The second half of The Book on the Bookshelf focuses largely on modern library stacks. We learn that tall narrow windows indicate the location of a building's main shelf holdings. Petroski traces the construction of the old British Museum Reading Room, built in a courtyard under a dome bigger than St. Peter's in Rome. In passing, he reminds us that a character in E.M. Forster's novel Howards End suffers a heart attack, overturns a bookcase and is smothered to death by the falling volumes: How many bookmen and women have worried about -- or tacitly yearned for -- such a death? Melvil Dewey, it turns out, was quite a visionary, even managing to foresee the moveable compact shelving found in modern research libraries: "A series of 100 double faces [double-sided bookshelves] could be swung together, with one 75 cm aisle for the series. On an average it would be necessary to move 25 cases to transfer the aisle to the face needed . . . "

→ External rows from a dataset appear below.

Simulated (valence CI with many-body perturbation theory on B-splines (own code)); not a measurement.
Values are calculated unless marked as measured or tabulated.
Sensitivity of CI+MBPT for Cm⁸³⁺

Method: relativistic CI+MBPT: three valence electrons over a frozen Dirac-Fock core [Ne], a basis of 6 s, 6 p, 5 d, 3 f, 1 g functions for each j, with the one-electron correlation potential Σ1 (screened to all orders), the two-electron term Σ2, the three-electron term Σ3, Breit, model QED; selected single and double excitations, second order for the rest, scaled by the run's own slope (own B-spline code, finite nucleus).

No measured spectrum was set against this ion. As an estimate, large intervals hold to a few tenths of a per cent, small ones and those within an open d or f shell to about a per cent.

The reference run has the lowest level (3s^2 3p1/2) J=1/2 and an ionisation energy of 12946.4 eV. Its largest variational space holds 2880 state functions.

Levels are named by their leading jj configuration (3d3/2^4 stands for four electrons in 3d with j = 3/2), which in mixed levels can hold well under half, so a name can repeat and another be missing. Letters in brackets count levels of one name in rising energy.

In his final pages, Petroski reflects on compact discs, the Internet and various approaches to the digital storage of information. Wisely, he doesn't hazard anything beyond a wan guess or two about their impact on libraries during the next millennium. Instead, he ends his appealing survey with an appendix largely devoted to the advantages and disadvantages to 25 different systems for arranging one's books -- by author's last name, by size, by ISBN number, by publisher, by read/unread titles, by order of acquisition, etc.
Alas, Petroski for all his wisdom in these matters does overlook one widespread method of book arrangement -- what one might dub the domestic jumble, when restless book accumulation slowly sweeps aside vain efforts at logic and design. As Wallace Stevens once observed, "A great disorder is an order. . ." A truth that some of us know all too well.